Will send a patch - thanks for reporting with details, -Harry
@@ -362,6 +362,9 @@ service_lcore_attr_get(void)
"Service core add did not return zero");
TEST_ASSERT_EQUAL(0, rte_service_map_lcore_set(id, slcore_id, 1),
"Enabling valid service and core failed");
+ /* Ensure service is not active before starting */
+ TEST_ASSERT_EQUAL(0, rte_service_lcore_may_be_active(slcore_id),
+ "Not-active service core reported as active");
TEST_ASSERT_EQUAL(0, rte_service_lcore_start(slcore_id),
"Starting service core failed");
@@ -382,7 +385,23 @@ service_lcore_attr_get(void)

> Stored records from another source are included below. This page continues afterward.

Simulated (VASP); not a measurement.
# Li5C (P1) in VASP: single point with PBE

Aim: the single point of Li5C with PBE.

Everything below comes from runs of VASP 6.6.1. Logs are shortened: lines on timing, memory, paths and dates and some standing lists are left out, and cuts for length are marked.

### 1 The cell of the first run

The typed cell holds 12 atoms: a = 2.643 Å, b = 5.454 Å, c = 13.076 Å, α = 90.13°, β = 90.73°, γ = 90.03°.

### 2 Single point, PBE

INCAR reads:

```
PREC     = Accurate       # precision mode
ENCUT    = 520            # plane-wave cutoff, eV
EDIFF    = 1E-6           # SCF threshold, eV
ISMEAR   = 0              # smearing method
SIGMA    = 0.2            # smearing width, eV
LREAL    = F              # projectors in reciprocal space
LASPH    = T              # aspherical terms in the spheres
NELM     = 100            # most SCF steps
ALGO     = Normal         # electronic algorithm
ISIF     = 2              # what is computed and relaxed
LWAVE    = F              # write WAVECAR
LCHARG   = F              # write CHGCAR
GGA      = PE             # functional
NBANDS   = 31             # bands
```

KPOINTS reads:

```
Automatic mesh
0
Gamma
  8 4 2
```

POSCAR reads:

lcore_attr_id, &lcore_attr_value),
"Invalid lcore attr didn't return -EINVAL");
- rte_service_lcore_stop(slcore_id);
+ /* Ensure service is active */
+ TEST_ASSERT_EQUAL(1, rte_service_lcore_may_be_active(slcore_id),
+ "Active service core reported as not-active");
+
+ TEST_ASSERT_EQUAL(0, rte_service_map_lcore_set(id, slcore_id, 0),
+ "Disabling valid service and core failed");
+ TEST_ASSERT_EQUAL(0, rte_service_lcore_stop(slcore_id),
+ "Failed to stop service lcore");
+
+ /* Wait until service lcore not active, or for 100x SERVICE_DELAY */
+ int i;
+ for (i = 0; rte_service_lcore_may_be_active(slcore_id) == 1 &&
+ i < 100; i++)
+ rte_delay_ms(SERVICE_DELAY);
+
+ TEST_ASSERT_EQUAL(0, rte_service_lcore_may_be_active(slcore_id),
+ "Service lcore not stopped after waiting.");
TEST_ASSERT_EQUAL(0, rte_service_lcore_attr_reset_all(slcore_id),
"Valid lcore_attr_reset_all() didn't return success");